This is not a debate about the current welfare reform proposals – whether the detail is right, whether the time is right as recession looms, whether they will work.

It’s a debate about the future, and establishing the principles that need to underpin our welfare state.

There’s broad agreement about what the welfare state of the future needs to encompass:
• Access to good work, well remunerated, sustainable, with the opportunity for progression
• Services to enable parents to find and keep work (childcare, employment services, access to training and skills, transport, housing, family support)
• Adequate financial support for families whether in or out of work

The arguments I want to make today:
• Have we got the right emphasis in our vision on the role of paid work?
• What’s the right ’deal‘ – if we’re talking of something for something and how to make that fair?
• What are the right processes, incentives, penalties and rewards?
• What’s the purpose of the welfare state, what are the measures of success?

Taking the last first. For CPAG, the purpose is the prevention and eradication of poverty. I buy the language of an ‘enabling‘ welfare state. At the heart of that lie adequate incomes – a prerequisite of poverty prevention and social participation (including looking for paid work – you won’t have the energy to do that if you’re worn out making ends meet). Provision of an adequate safety net is the prerequisite for an enabling welfare state, not a sign that it’s failed.

That financial support needs to be put in place alongside decent jobs: that means obligations and expectations on employers to provide decent pay, prospects, training (especially for those in lower level jobs – yet in most companies the balance of training budgets is weighted towards more senior staff), flexible, family friendly employment, autonomy and control over your work. The rhetoric around individuals in the welfare reform debate has been hard-line – all about rights and responsibilities, conditions and sanctions. We need to be much more demanding of employers and their responsibilities too. We need to face head on the structural injustice in the labour market, the gender pay gap, the so-called ethnic penalty, the fact that disabled people earn less at every level of qualification than those with equivalent qualifications without a disability. That is not a result of lack of individual aspiration – it reflects employer discrimination, geographic pockets of disadvantage, poor practice, and structural inequality. All must be addressed.

But then we must ask – if the workplace is made fairer, if the support is in place, what is it reasonable to expect of individuals? Is work related activity, work activation, rightly the norm for nearly everyone? That’s the thrust of current welfare reform (the design of the Employment and Support Allowance, the new work capability assessment, transferring lone parents and carers onto JSA); and it’s the thrust of the Progress proposals published today too. But that significantly ignores the value we should place on caring. That’s not to trap people in caring roles so that they become too detached from a labour market they may want to re-enter in time. But caring too is working, and the carer and his or her family are best placed to determine when they need to be available to provide that care. If we’re talking of an enabling welfare state, based on individual empowerment and autonomy, you don’t impose that with conditions, you support people in their choices, help them achieve their goals.

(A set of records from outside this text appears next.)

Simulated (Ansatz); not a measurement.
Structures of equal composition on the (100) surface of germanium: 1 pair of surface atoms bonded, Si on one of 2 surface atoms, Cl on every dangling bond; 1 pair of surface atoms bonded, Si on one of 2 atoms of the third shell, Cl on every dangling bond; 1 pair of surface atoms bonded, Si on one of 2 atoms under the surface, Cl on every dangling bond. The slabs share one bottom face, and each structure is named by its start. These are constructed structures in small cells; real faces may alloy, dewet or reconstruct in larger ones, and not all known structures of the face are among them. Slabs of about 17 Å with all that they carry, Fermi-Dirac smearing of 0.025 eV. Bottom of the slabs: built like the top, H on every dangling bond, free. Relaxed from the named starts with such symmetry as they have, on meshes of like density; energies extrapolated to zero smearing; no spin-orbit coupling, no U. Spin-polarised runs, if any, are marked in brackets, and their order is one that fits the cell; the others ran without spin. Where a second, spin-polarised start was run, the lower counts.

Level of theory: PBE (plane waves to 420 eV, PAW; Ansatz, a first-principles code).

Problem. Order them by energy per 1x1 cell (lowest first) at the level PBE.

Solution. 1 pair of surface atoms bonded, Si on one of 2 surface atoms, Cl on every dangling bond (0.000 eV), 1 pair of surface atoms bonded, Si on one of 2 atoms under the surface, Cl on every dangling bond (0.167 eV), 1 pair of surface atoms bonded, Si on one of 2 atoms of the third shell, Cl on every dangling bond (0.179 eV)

Lastly I want to say something about behaviour – of the system, not the individual. The language we use and the processes we put in place need to offer dignity and respect. You don’t give respect in a punitive, stigmatising or infantilising system. Current thinking carries risks.

First, discretion and personalisation of services will be exercised in the context of an unequal bargaining relationship between the claimant and the personal adviser – where is the independent advocacy to protect the vulnerable claimant against the mighty state?

Second, respect is at risk when providers are rewarded for achievement of over-crude results. CPAG has been reviewing the consequences of contracting out labour market services in a number of countries and we are publishing a new report on Monday which will show that privatising employment services doesn’t guarantee improved quality. Contracts need to be vigilantly managed and terms controlled.

And nothing is dignified about living on an inadequate income, unable to provide for your kids.

So, we agree on the importance of jobs, skills, support, and, I’d add, proper attention to the caring role. The argument is about how best to put all that in place.

I hope there’s no argument about the goal: to end poverty for good.